Property Ladder Innovation brings about 10x Income Mortgage
November 25, 2021
There are interesting innovations in the mortgage and property world that can see borrowers achieving a loan of up to 10 x income with just a 5% deposit.
Both these schemes have their relative merits. For many, this will be the only way to get on the property ladder so that should be applauded.”LONDON, UNITED KINGDOM, November 25, 2021 /EINPresswire.com/ -- These new mortgage schemes work in two quite different ways.
— Richard Campo
The first relates to long-term fixed rates. Kensington, a non-High Street mortgage lender, has created a range of fixed-rate mortgages that can last up to 40 years.
Due to the length of the fixed-rate, they do not need to do background ‘stress tests’ which typically inhibit borrowing, as lenders need to factor in a higher variable rate at the end of the initial product, plus any increase in interest rates in that time. As this mortgage is fixed for the term of the loan, they do not need to consider these factors meaning First Time Buyers, and those with an income of £100k + can borrow up to SIX times their salary
The second mortgage innovation is Gradual Homeownership. A new type of lender called Wayhome offers a joint ownership structure.

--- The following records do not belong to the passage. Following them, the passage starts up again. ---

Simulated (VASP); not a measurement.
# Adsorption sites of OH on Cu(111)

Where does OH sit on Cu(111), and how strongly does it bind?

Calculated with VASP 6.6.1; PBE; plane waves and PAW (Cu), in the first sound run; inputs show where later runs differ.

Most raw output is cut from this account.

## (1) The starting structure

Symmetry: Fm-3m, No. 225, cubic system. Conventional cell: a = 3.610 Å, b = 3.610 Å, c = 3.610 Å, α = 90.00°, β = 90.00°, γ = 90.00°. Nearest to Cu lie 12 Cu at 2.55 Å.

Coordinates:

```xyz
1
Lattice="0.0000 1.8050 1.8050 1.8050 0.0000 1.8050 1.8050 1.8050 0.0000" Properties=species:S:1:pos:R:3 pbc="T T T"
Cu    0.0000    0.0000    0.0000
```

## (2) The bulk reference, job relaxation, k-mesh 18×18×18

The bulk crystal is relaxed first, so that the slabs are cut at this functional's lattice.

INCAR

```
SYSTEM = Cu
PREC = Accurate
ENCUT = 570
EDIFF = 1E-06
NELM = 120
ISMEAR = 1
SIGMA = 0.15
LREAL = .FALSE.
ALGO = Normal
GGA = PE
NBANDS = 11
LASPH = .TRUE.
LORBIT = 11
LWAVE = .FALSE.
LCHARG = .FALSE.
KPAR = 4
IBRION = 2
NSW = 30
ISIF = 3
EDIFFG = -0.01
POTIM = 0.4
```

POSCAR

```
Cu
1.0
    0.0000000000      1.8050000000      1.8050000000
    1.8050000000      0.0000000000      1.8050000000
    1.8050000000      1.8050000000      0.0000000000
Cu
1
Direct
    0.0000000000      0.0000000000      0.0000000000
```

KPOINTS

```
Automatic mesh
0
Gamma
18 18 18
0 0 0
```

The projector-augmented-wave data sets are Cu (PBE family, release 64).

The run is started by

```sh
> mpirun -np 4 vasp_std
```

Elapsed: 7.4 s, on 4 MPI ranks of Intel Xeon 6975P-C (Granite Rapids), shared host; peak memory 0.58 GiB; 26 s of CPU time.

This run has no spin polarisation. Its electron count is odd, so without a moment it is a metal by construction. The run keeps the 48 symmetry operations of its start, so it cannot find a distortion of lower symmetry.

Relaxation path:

When a borrower puts down a 5% deposit initially, Wayhome buys the remaining 95% of the property, and the borrower ‘rents’ the remainder. The borrower is free to buy parts of the property on a monthly or ad hoc basis until they own 40%. From that point, the borrower needs to move to a conventional mortgage to buy the rest of the property. This scheme allows a person to borrow up to TEN times their income, as affordability will be evidenced in the rent already being paid. The borrower’s income must be between £30-140k to qualify and the maximum property value at purchase is £500k and must be within an approved area.
Wayhome is very interesting as this is a different style of homeownership which is akin to Sharia-compliant finance. However, the Kensington mortgages are comparatively expensive, starting at 2.83% (with a 40% deposit to a term of 15 years) up to 4.30% (with a 5% deposit up to a term of 40 years), so if a borrower needs that amount to complete a home purchase or remortgage, then that works well. If a borrower needs a more modest sum but wanted long term security, it would probably still be recommended to most borrowers to take a standard 5 year fixed rate as they can start as low as 1.28% (with a 40% deposit) as interest rates are not projected to go high enough to justify the higher-margin that the Flexi Fixed range from Kensington offers.
To put that in context, on a £250,000 repayment mortgage, over a term of 25 years, in the first 5 years borrower pays £70,124* with the Kensington mortgage compared to £58,653* with the current market-leading 5-year fixed deal. A huge £11,471 extra for ‘peace of mind’ against rate rises that are not forecast to go that high. (*Information provided by Twenty7Tec. This cost includes interest, fees, and capital repaid.)